Arsenal go into the closing stretch with the title still in their hands, but Crystal Palace are not shaping up like an opponent ready to empty the bench. Oliver Glasner has already said Palace may make earlier substitutions, possibly after 60 or 70 minutes, or one or two at half-time, but he will not rotate a lot. That matters because Palace also have the Conference League final against Rayo Vallecano in Leipzig on May 27.
Why Palace may still make Arsenal work
Glasner's wording was fairly clear. "Yes, we will maybe make more and earlier substitutions, maybe after 60, 70 minutes latest, maybe one or two at half-time if that's possible, but everything else we won't do," he said.
That is not the same as waving through Arsenal's title charge. It still leaves Palace with enough of a competitive edge to make the match awkward, especially with only two Premier League games left for Arsenal. The Gunners are top with 79 points, and their next two league fixtures are Burnley on May 18 and Crystal Palace on May 24.
Rodri is keeping the pressure on Arsenal
The other side of the story is the pressure coming from Manchester City. Rodri is already doing the title-race mind game in public, saying, "Everything can happen. We need them to drop points, which could happen in the next game or the last one. If I was in their position, it's not easy to finish the task. We have to be there pushing until the end."

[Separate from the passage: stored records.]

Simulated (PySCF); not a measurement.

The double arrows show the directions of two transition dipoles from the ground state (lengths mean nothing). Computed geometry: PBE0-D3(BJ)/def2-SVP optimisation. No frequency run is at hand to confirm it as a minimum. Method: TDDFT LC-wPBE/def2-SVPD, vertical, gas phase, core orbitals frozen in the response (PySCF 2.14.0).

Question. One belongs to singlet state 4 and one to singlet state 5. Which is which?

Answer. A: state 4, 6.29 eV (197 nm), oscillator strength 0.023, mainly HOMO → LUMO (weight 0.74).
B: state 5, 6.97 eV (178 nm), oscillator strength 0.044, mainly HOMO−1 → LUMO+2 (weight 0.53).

He also reached back to City's 2022 collapse against Aston Villa to underline the point. "I mean, from our experience, we were losing the title [to Liverpool] against Aston Villa at our home in minute 80 [in 2022]. So everything can happen in football," he said. City are second on 77 points, so the gap is still live if Arsenal wobble.
The numbers still favour Arsenal. Opta Analyst gives them an 86.5% chance of finishing first, and it ranks their remaining fixtures as the easiest in the Premier League. That is the real frame here. Arsenal are favourites, but Palace do not sound like a side planning to make the title race easier than it already is.